How will the new law work? A worker whose household cash income is $60,000 in 2016 and who gets no health benefits from her employer would receive a subsidy equal to approximately $9,000. Because the firm provides no health insurance, it must pay a $2,200 penalty, leaving a net gain of about $6,800. By contrast, a worker earning equal compensation who receives employer-provided insurance would receive a subsidy around $3,500 from the exclusion of health benefits from his taxable wages, leaving him more than $3,000 worse off than his counterpart whose employer offers no insurance.  This pattern holds until compensation reaches about $84,000, at which point the two subsidies are about the same.  Workers earning more than $84,000 do better under the current employer-provided system than they will under the new system.
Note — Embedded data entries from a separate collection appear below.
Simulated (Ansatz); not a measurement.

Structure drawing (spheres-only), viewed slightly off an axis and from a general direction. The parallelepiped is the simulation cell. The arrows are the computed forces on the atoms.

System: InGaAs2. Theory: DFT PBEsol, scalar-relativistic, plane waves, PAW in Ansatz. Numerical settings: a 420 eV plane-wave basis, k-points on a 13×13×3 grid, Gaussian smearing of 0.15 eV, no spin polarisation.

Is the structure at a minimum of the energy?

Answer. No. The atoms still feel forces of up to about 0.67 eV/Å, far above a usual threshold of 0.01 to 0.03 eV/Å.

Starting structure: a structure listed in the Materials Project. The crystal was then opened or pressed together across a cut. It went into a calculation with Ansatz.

Except for the employer penalty for larger firms mentioned above, there are only limited mechanisms to stop employers from dropping coverage and allowing their employees to enter the exchange. Of course, some firms may be reluctant to switch because they are uncertain about changes to the health law or because some workers will insist on keeping their existing plans, at least until they see how the new exchanges work.  But new firms, which over time grow and absorb larger shares of the labor force, will not face the demands posed by longtime employees.  And the exchange doesn’t fully go into effect until 2014.

Congress could have avoided many of the problems that will result from this shift from employer-sponsored insurance to the exchanges by providing the same subsidy to all households with equal incomes.  Perhaps it will move in this direction as the law is refined over time.